Market Profile

A Market Profile is an intra-day charting technique (price vertical, time/activity horizontal) devised by J. Peter Steidlmayer, a trader at the Chicago Board of Trade (CBOT), ca 1959-1985. Steidlmayer was seeking to evaluate market value as it developed in the day time frame. Steidlmayer’s charts displayed a bell shape, fatter at the middle prices, with activity trailing off at the higher and lower prices. In this structure he recognized the ‘Normal’, gaussian distribution he had met with in college statistics, (3).

The Market Profile graphic was introduced to the public in 1985 as a part of a CBOT product, the CBOT Market Profile (CBOTMP1) (2). CBOTMP1 included the new Liquidity Data Bank (LDB) data; end-of-day clearings, identified by the class of trader in the pits ( (1) local, (2) commercial, (3) members filling for other members and (4) members filling orders for the public). The Profile was proposed as a trading methodology for using these new data. CBOTMP1 advertised the Profile/LDB as the way to ‘Improve Performance’. It is described as “the only variable-cost ticker service in the commodities industry.”
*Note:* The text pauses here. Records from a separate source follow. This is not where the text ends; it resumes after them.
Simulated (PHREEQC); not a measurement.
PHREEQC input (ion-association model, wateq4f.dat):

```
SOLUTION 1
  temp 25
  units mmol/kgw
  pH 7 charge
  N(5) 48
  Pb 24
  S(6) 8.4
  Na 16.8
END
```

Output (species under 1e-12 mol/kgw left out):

The promotional material says the Profile is to be the link between the CBOT data and the market. A Profile graphic is to be used to tell “what the market is doing”; the LDB data is for finding the market’s ‘condition’. As a part of the data-display connection in CBOTMP1, the price of the peak cleared volume is identified as the Point of Control (POC). Following the normal distribution analogy, the central seventy percent of trading activity about POC (+/- one standard deviation) is termed the ‘Value Area’.